If you have a large outstanding debt on one or more credit cards, you may be struggling to bring that debt down. It can take years of making the minimum payment to actually zero out the balance, because interest accounts for such a large portion—as much as half—of each payment issued. Also, since most credit cards have variable interest rates, minimum payment amounts frequently increase, as rates climb higher.
The process of paying off credit card debt becomes even more complicated when multiple credit cards are involved. Varying monthly payment due dates, coupled with different minimum amounts owed can make the credit card game a thorny situation, indeed. But fortunately, if you own your own home, and you have some solid equity built up in it, you can apply for a home-equity loan, which you can in turn use to pay off your credit card debts.

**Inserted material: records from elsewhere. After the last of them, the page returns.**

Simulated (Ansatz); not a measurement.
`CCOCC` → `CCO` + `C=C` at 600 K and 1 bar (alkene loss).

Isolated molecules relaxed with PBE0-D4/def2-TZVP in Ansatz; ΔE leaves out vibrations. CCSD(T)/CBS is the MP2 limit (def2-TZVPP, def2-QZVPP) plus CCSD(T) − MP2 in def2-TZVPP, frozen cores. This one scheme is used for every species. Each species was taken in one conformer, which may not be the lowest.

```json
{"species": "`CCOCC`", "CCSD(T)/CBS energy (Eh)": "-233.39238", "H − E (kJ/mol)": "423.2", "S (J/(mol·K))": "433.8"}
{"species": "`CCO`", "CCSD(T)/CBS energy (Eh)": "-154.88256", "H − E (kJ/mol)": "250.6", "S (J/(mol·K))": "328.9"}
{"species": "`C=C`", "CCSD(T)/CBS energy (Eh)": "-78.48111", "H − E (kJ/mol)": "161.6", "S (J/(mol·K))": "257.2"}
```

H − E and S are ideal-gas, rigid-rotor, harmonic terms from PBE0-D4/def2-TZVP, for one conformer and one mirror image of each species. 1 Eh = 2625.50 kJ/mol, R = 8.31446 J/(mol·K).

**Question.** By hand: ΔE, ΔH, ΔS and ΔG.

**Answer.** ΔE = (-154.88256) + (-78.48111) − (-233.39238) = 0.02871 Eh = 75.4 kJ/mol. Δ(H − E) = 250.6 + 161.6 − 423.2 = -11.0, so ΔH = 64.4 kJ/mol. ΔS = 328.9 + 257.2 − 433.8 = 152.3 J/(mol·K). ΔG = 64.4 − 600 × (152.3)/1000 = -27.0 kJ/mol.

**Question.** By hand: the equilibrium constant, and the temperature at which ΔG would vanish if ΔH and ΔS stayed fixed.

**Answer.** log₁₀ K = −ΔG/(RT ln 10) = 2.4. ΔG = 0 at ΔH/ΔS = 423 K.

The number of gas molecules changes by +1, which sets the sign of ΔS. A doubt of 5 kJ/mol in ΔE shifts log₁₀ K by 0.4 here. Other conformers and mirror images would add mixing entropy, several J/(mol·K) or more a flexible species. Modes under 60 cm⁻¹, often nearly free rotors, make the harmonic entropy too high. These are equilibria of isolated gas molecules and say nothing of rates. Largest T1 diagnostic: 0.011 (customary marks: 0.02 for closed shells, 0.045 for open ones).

- Those with massive credit card debts may struggle to bring down their balance, despite religiously making minimum monthly payments.
- Individuals with equity built up in their homes may wish to consider apply for a home-equity loan, which may be used to pay off credit card debt.
- Home equity loans offer the advantage of low interested rates, that are often modestly higher than primary mortgage rates.
- Taking out a home equity loan may be too risky a prospect for some people, who fear losing their homes, in the event that they default on the loan.
There are a few important characteristics to home-equity loans that one must consider, when contemplating this strategy of paying off credit card debt. The most important aspect is the risk you one takes on when securing the loan with their home as collateral. In the event a borrower is unable to repay the loan, there's the very real and terrifying possibility that his house may be seized and sold by the lender, to collect on the funds he's owed.
For many families, the prospect of losing their home may be too off-putting. While credit scores are repairable, uprooting your family due to a foreclosure on your home can be an unimaginable, permanently scarring event. Moreover, a home-equity loan can also and up being vastly more expensive than a similar debt consolidation loan, because it requires a home appraisal, along with other fees typically associated with primary mortgage transactions.
A home equity loan is typically referred to as a "HELOC," which stands for Home Equity Line of Credit.
On the other hand, one of the great advantages to using a home-equity loan to pay off credit card debt is the low interest rate afforded to these secured loans. Most home-equity loan rates are just a step higher than primary mortgage rates, and they are usually much lower than average credit card interest rates. Therefore, using a home-equity loan can help you pay off your credit card debt much sooner, since less money funnels towards drawing down accrued interest. Furthermore, the interest charged on a home-equity loan is also tax-deductible, for those who itemize deductions on their tax returns. Due to the combination of interest and tax savings advantages, many believe that the home equity loan option reigns supreme over other debt-management strategies.